Conversely, the proposed LS-STFT spectrogram is illustrated in Fig. 7, computed under an identical frequency budget $M$ . Through periodic subband warping, the sampling density allocated to narrowband components is effectively increased. The visual prominence and structural sharpness of these signals are significantly enhanced, providing a more discriminative representation for the detection network.

IV-D2 Overall Detection Results on SpaceNet dataset

Table III reports the main detection results on SpaceNet dataset in terms of mAP@0.5:0.95 and precision/recall at IoU equal to 0.5. On the linear-frequency STFT input, the three detector families already span a broad operating range. YOLO11 ${}_{\text{STFT}}$ offers the lowest latency but only reaches 50.3 mAP@0.5:0.95 with a relatively conservative recall of 0.62. RF-DETR ${}_{\text{STFT}}$ slightly improves mAP to 53.4 and recall to 0.66, reflecting the benefit of end-to-end matching and global attention, while D-FINE ${}_{\text{STFT}}$ further pushes mAP to 60.6 and recall to 0.73 by refining box quality at high IoU. This hierarchy suggests that SpaceNet dataset is not trivial for standard detectors, especially when narrow-band and wide-band signals must be handled within a single model.

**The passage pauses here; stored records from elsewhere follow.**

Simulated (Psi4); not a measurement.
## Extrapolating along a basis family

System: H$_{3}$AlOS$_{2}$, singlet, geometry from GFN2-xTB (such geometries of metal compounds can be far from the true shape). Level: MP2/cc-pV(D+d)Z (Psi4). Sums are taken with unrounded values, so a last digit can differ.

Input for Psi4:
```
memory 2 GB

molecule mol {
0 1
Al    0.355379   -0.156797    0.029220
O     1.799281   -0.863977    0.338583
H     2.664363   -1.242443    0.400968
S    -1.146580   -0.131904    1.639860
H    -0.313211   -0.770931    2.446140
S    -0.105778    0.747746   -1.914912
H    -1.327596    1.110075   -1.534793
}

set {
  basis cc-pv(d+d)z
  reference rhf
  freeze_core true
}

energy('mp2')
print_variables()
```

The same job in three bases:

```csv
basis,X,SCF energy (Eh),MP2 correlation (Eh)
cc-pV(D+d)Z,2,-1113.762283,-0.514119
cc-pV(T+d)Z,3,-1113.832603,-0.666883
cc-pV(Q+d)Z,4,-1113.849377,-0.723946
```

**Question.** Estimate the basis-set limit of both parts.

Replacing the linear-frequency STFT with the proposed log-space mapping LS-STFT yields consistent and substantial gains across all three detector families. On YOLO11, mAP@0.5:0.95 improves from 50.3 to 62.7, which corresponds to a relative gain of about $25\%$ , and both precision and recall increase from 0.76 and 0.62 to 0.83 and 0.76. On RF-DETR, mAP@0.5:0.95 rises from 53.4 to 69.9, accompanied by precision and recall gains from 0.78 and 0.66 to 0.86 and 0.81. On D-FINE, mAP@0.5:0.95 improves from 60.6 to 74.3, with precision and recall moving from 0.82 and 0.73 to 0.88 and 0.83. The larger margins observed for the DETR family indicate that LS-STFT particularly stabilizes localization at higher IoU thresholds, where precise alignment of spectral boundaries is critical. Overall, these improvements confirm that constant relative resolution and sharpened narrow-band structures benefit both one-stage and transformer-based detectors, without changing their architectures or loss functions.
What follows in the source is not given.